Consider housing. When hurricane Katrina demolished more than 275,000 homes, America was $80 billion poorer. In contrast, after the recent financial hurricane demolished the value of homes, there were 750,000 more homes in America. Current owners will get $2.1 trillion less when they sell and will have to forgo that new car or vacation. But future buyers will save $2.1 trillion and that new car or vacation will go to them, rather than the seller...One caveat: the housing boom distorted the housing market, and so created housing stock that may be intrinsically less valuable than it should be, because it's composed of the wrong kinds of houses (3,000-4,000 square feet, anyone?) in the wrong places - sprawled out into new exurbs. That means higher energy costs, m0re time in traffic, and perhaps less economically dynamic communities than more intelligent development might have produced. The detritus of the housing bubble is visible on any road trip -- for example, the long rows of behemoth single-family homes lining I-90 for dozens of miles west of Chicago's O'Hare Airport.
Just like housing market, the fall in the stock market represents a shift in wealth from current owners to future buyers. People who buy stocks today get the same asset for $3.6 trillion less than those who purchased stock at the peak of the bubble...
Another caveat: lots of stocks will disappear in a wave of bankruptcies. To say that that's part of the natural order of things begs the question of whether we come out the other end with a more- or less-dynamic set of companies, and whether those companies produce more or less sustainable wealth for more or fewer people. If the US. auto industry disappears, for example (or the U.S.-branded behemoths, in any case), that will create enormous hardship -- though whether that loss would prove to be a long-term good or evil is impossible to know at this point.
Still, no one ever said that creative destruction was efficient. Atkinson's larger point -- -- that this bust will transfer wealth from the old to the young, and from the wealthy to the middle class -- gives new resonance to the term correction:
The real issue is who bought high and who is now able to buy low. Generally, older people who hoped to sell their assets at high prices have been made worse off. But don't go clamoring for an increase in Social Security benefits for the AARP set quite yet. For most older Americans who bought houses before 2000, home values are exactly where they would be had the price increases between 1987 and 2002 continued in a straight line, instead of booming from 2002 to 2005 and subsequently crashing. The same applies to equity values. Even with the recent bear market, the S&P 500 is still higher than it would be had it increased from 1985 to the present at the rate it did from 1950 to 1985. Indeed, from 1980 to the present, the S&P 500 has increased in value 30 percent more than the economy as a whole.I'm reminded of the alleged mantra of Rahm Emanuel: a crisis is a terrible thing to waste. The core of Obama's campaign was a commitment to reverse the 30-year trend of rising income inequality, to restore "balance" and "fairness" to our economy. His whole budget is oriented toward that overriding goal This correction, if it doesn't spiral into political instability, authoritarianism and war, may provide a gigantic shove in the right direction.
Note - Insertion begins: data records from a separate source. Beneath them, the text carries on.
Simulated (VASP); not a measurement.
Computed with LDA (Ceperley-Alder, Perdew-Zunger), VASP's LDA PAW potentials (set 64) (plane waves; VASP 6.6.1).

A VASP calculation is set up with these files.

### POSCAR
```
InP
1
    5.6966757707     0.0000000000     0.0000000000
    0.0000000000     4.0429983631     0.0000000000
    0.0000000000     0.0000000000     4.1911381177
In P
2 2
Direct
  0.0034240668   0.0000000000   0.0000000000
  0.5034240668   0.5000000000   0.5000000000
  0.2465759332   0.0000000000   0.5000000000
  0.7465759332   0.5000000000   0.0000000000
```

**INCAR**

The second set of "losers" are the rich. The fact that the top 10 percent of American households own at least 70 percent of American assets means that the recent decline in asset prices hit the richest the hardest..
The fact that the losses are concentrated among the rich and baby boomers is not a bad thing. The last several decades have seen the wealthiest Americans get wealthier much faster than the average American. If they lose more now, it just helps reverse a longstanding inequitable trend. Likewise, if the collapse in stock prices means that more people now in their 50s and 60s (including me) have to work an extra few years before retiring, it is all to the good.